In my previous avatar in Dubai, I had a wall clock in my living room. For a long time, I’d not check time on my phone upon waking up, but walk up to the clock, check out the time, and set the schedule for the day. Say it was 8am. I’d give myself an hour to have breakfast, a shower and a dress-up window to get ready to leave for work. On most days, I’d find it would be 10.30am — on the clock — by the time I was ready to leave. On occasion, I’d double-check the time on my phone, just to ensure the clock wasn’t faulty — but then, if the battery was running out, surely it would wind down its pace and not amp it up?
Where did all that time go?
I had no answers. It’s not that I was terribly slow at making myself an egg-and-toast brekkie, or that I’d take an hour to slap on makeup. So why was I lagging? It used to be a scenario that would set off a chain reaction: for instance, crisp winter days, when I toyed with the idea of walking half-a-kilometre to the metro station to catch a train, would see me frantically trying to flag a taxi because I had a meeting at MoE or Dubai Mall or some other place at 11am sharp.

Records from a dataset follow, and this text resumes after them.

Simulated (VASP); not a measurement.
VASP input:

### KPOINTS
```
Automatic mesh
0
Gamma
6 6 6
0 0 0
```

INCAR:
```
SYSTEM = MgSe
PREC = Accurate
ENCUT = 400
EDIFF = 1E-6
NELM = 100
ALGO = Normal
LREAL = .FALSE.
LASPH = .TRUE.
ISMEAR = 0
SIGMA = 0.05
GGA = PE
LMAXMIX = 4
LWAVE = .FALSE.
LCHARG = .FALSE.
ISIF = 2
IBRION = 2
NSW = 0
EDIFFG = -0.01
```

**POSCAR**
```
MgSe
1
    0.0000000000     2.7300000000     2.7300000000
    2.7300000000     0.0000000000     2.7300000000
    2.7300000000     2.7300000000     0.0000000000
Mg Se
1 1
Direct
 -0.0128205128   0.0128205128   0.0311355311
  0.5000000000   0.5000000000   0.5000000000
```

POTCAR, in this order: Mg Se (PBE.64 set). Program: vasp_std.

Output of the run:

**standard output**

Time, I told myself, had gone on a fishing expedition.
It came back to me last weekend, when I was talking to my father, and we were discussing (no prizes for guessing) social isolation, and he said something strange. For the past 15 months or so, he’s been on his own, the only “interaction” he has — from a distance — is with his masked household helps who pop in twice a day to cook and clean. But, he said, time has flown despite the “live alone”. A week feels like a day. “The other day”, he sent roast chicken to my brother’s place via an errand boy. Then he corrected himself. “That was actually more than a week ago, yet it feels like yesterday: where is all the time going? I’d have thought living in the shadow of such a challenging situation would make time crawl to a standstill… the opposite seems to have happened.”
I couldn’t agree more. Time has been flying like it’s on an Olympian sprint-winning streak. I’ve not been to Kolkata, where a major chunk of my family and friends’ circle still live, since January last year. It’s a year-and-a-half since I last saw any of them, and I don’t feel it’s been “a while”. It’s been almost six months since I moved back to Dubai; it feels like yesterday. Whenever Facebook or Apple calendar throws up a “memory”, I wonder: gosh, has it been five years or seven years or 10 years already? I swear I believed this happened last year — even though I realise I was locked in for most of 2020 and there couldn’t have been much chances of photo-ops.
The only time I feel time is in slow-mo is when I’m working out. Has it been half an hour since I started my first batch of exercises? Nope. Only 17 minutes, 13 more to go till you get the well-rounded figure.
Of late, I have been thinking of a time in my childhood when we had a help — more a family member — called Rajuddin, shortened to Raju. He was the man about the house, deciding our (my brother’s and mine) routine for the day. When I was seven or eight years old, we lived in a house with a park in front. At 4pm, I’d be taken to the park to play. One day, I wanted to go out at 3pm. “No,” said Raju, “from 3pm to 4pm is my afternoon siesta time, and I will not sacrifice my sleep to entertain you. Wait for an hour.” He gave me his watch. It showed 3pm. “Wake me up at 4pm.”
He crashed on a mattress (that we Bongs call a madoor), next to the sofa, and started snoring immediately. I plopped down next to him, held his watch in my hand, stared at it, and waited for 60 minutes to pass. The moment the hour hand touched the 4pm mark, I started shaking him violently. He woke up and glared at me. “Don’t tell me you were keeping track of time?”
“I was,” I said. “I didn’t realise one hour could be this long. Now let’s go!”